My new EeePC 1201PN netbook has 2 GB of RAM. Call me shortsighted but I feel like “that ought to be enough for me”. I’m not trying to claim that it ought to be enough for everyone. I am, however, questioning the utility of swap space for those skilled in the art of computing.
Technology marches on: This ancient 128 MB RAM module is larger than my digital camera’s battery charger… and I just realized that comparison doesn’t make any sense
Does anyone else have this issue? It has gotten to the point where I deliberately disable swap partitions on Linux desktops I’m using (
'swapoff -a'), and try not to allocate a swap partition during install time. I’m encountering Linux installers that seem to be making it tougher to do this, essentially pleading with you to create a swap partition– “Seriously, you might need 8 total gigabytes of virtual memory one day.” I’m of the opinion that if 2 GB of physical memory isn’t enough for my normal operation, I might need to re-examine my processes.
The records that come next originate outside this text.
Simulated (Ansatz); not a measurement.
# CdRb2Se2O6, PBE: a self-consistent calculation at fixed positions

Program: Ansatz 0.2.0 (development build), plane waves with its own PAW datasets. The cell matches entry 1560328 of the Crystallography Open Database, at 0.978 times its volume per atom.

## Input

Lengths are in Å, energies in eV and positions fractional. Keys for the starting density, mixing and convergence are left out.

In the course of my normal computer usage (which is definitely not normal by the standard of a normal computer user), swap space is just another way for the software to screw things up behind the scenes. In this case, the mistake is performance-related as the software makes poor decisions about what needs to be kept in RAM.
And then there are the netbook-oriented Linux distributions that insisted upon setting aside as swap 1/2 gigabyte of the already constrained 4 gigabytes of my Eee PC 701’s on-board flash memory, never offering the choice to opt out of swap space during installation. Earmarking flash memory for swap space is generally regarded as exceptionally poor form. To be fair, I don’t know that SSD has been all that prevalent in netbooks since the very earliest units in the netbook epoch.
Am I alone in this? Does anyone else prefer to keep all of their memory physical in this day and age?